A report into woodfuel usage published this week indicates that by using the equivalent of over 1 million green tonnes of woodfuel in 2009, large-scale energy generators and local heat users saved over half a million tonnes of CO2 emissions.

This low cost, low-carbon option is proving particularly popular with small to medium businesses and community heat projects, which account for the largest number of woodfuel installations in the past year.

Environment Minister, Roseanna Cunningham said:

“This is excellent news for Scotland. The fact that businesses across the country are making the move to woodfuel shows it makes business sense and that confidence in this emerging sector is helping new, local suppliers to make a go of their woodfuel business.

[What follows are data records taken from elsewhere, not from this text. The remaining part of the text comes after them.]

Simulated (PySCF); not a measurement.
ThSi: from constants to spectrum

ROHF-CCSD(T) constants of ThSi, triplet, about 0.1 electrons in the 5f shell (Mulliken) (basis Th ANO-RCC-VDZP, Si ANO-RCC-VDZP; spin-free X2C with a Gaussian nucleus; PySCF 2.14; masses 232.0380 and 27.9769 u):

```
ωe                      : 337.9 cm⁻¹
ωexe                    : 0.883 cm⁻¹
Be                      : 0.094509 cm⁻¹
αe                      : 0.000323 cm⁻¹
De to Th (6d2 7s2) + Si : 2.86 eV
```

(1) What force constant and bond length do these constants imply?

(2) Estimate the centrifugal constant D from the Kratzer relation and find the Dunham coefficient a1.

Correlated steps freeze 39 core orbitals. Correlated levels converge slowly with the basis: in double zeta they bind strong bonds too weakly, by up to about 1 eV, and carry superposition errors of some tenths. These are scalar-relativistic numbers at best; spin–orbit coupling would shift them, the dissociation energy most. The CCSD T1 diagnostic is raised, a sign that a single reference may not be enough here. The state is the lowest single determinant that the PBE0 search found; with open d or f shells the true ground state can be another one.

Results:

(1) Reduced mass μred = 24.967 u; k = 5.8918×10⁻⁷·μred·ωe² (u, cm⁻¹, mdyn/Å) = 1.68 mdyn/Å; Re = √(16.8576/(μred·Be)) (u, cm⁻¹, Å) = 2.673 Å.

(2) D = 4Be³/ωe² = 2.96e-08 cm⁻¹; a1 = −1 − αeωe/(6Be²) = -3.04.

“But the increasing demand for clean, green woodfuel means that we have to make the best and most efficient use of all our available resources.

“A recent study indicates that there could be over 400,000 tonnes of biomass material available from as yet untapped sources that could be recovered and processed into wood chips or pellets.

“This additional but finite resource is available at locations all over the country so it makes sense that we focus our efforts on using it locally, prioritising it for local heat or combined heat and power generation.”

Overall demand is expected to rise to around 1.3 million green tonnes (669,840 odt) in 2010 and current proposals could further increase demand in the future. The Scottish Government is starting work on a review of the blend of support for biomass, given its focus on supporting heat use.

Forestry Commission Scotland has also reconvened the Woodfuel Task Force to act on the findings of the study and explore ways of creating the infrastructure that will support and encourage efforts to capitalise on this material.

The Woodfuel Usage Study is at and the Arboricultural Arisings report can be found at

Notes to Editors
1) Forestry Commission Scotland serves as the Scottish Government’s forestry directorate and manages the 660,000 hectare national forest estate for the benefit of communities, biodiversity, the economy and to help in the fight to mitigate the effects of climate change. The use of wood as a fuel will help reduce harmful greenhouse emissions and the Commission is working hard to promote woodfuel developments across the country. The Commission continues to protect, manage and expand Scotland’s forests and woodlands in a way which helps in the fight against climate change.

2) The research on Arboricultural Arisings was carried out by Nevin Associates through the EU-funded RBAN project, managed by the Commission in partnership with the Scottish Government and Scottish Enterprise, with support from Glasgow & Clyde Valley Green Network Partnership.

3) Large-scale electricity and combined heat and power plants and heat use by timber processers currently accounts for around 90% of woodfuel usage.

4) Arboricultural arisings are material such as brash (thin branches where the woody material is generally less than 2 inches thick) and heavy timer/round wood (woody material more than 2 inches thick, which is the material which would have the most potential for biomass energy generation.

5) The Scottish Biomass Heat Scheme helped a 25% surge in the small-scale sector.